“[…] Judging from [Roger] Harper’s statement before the New Zealand tour, one would have to assume that [Kraigg] Brathwaite’s batting performances on the England tour and the matches immediately preceding the New Zealand series were of concern to the selectors.
“Given his scores in New Zealand, how does the move to appoint him captain make logical sense then—even with the absence of several senior players for Bangladesh?”
In the following Letter to the Editor, cricket enthusiast Louis Carrington questions the selection of Kraigg Brathwaite as Test captain as well as the limited roles for Sunil Ambris and Chemar Holder:
The West Indies selectors defy logic in their test team selection. Let us begin with the naming of Kraigg Brathwaite as captain.
I respect that with the number of players opting not to go on this tour, it was a difficult decision to find a suitable captain. However, let us analyse the rationale given by lead selector Roger Harper for appointing Rolston Chase as the vice-captain of the Test team to New Zealand, when he relieved Kraigg Brathwaite of that responsibility for him to concentrate on his batting.
This move produced scores of 21, 10, 0 and 24 and followed Brathwaite’s scores of 65, 4, 75, 12, 1 and 19 on the England tour. From a total of 231 runs, only 55 of them (in four innings) came after he was relieved of the vice-captaincy.

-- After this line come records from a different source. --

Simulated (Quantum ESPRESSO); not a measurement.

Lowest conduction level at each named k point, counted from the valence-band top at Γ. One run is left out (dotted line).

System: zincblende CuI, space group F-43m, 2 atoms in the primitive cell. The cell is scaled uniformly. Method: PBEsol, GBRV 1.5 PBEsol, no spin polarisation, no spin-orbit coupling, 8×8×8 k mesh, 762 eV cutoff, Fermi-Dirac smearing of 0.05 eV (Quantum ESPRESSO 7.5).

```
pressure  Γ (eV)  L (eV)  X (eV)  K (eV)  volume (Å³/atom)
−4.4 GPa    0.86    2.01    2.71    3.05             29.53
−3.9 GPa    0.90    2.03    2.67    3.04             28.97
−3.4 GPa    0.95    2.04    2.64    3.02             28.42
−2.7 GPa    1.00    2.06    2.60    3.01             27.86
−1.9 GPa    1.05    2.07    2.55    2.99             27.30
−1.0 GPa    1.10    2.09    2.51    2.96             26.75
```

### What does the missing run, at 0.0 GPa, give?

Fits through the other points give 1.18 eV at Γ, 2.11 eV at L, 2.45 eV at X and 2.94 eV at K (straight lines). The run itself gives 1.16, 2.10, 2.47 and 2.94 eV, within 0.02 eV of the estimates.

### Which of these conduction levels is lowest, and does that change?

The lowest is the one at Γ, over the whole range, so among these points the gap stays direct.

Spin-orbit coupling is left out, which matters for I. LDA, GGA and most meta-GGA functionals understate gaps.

Yet the selectors found it necessary to appoint him captain of a team with little or no test experience.
Judging from Harper’s statement before the New Zealand tour, one would have to assume that Brathwaite’s batting performances on the England tour and the matches immediately preceding the New Zealand series were of concern to the selectors.
Given his scores in New Zealand, how does the move to appoint him captain make logical sense then—even with the absence of several senior players for Bangladesh? If this is not throwing him under the bus, then I must ask what is?
Another questionable selections is that of John Campbell. After a reasonable start again England in 2019 with scores of 44, 33, 47, 11*, 41 and 0, he followed with scores of 55 and 19* against Afghanistan.
His scores on the England tour were 28, 8*, 12, 4, 32 and 0, followed by 26, 2, 14 and 68 in New Zealand.
Campbell’s total runs after his first six innings in 2019 were 176 with an average of 35.2, with one not out. His English tour produced the sum total of 84 runs at an average of 16.8, followed by 110 runs with a high score of 68 (in his final innings) in New Zealand at an average of 27.5.
An overall total since debut of 444 runs from 18 innings with three not-outs at an average of 29.6. One must ask are we rewarding mediocrity? Or, as one person commented after his score of 68, ‘has has he secured his seat on the plane for the next tour’ with one innings in New Zealand?
Even more baffling is the omission of Chemar Holder who made a reasonable debut against New Zealand but cannot making the touring party for the Test squad, and is only included in the limited overs squad.
Instead, Harper and company found room for two orthodox left arm spinners in Veerasammy Permaul and Jomel Warrican and a right arm off spinner in Rahkeem Cornwall, backed up by another left arm orthodox spinning all rounder in Kavem Hodge.
Were the selectors under the spirits of the season? Their reasoning and thinking had to be impaired by something to carry three spinners and a spinning all rounder.
An argument that can be made when questioning the selections is a case for Sunil Ambris. This is a versatile player who made his debut against New Zealand in 2017. He has played six test matches with a highest score of 43.
While, as I said earlier in relation to Campbell, we ought not to be rewarding mediocrity; this is not really such a case.
In the absence of a second wicketkeeper, Ambris could have been a more useful member of the touring party, since none of the three spinners included is likely to be a match winner. Ambris would have added more options in the batting and more balance as a contingency, even with his modest return thus far in the Test arena.
Harper and company ought to explain their thinking, otherwise one cannot help but think that they are band of marauding lunatics who cannot be taken seriously.
The composition of this Test team leaves a lot to be desired, even in the face of the withdrawals. The Test squad lacks balance and appears to be the work of persons that are consumed with the sprits of the current season.
In addition to saying that the more things change is the more they remain the same, I can also say doing the same things and expecting a different result is the beginning of lunacy.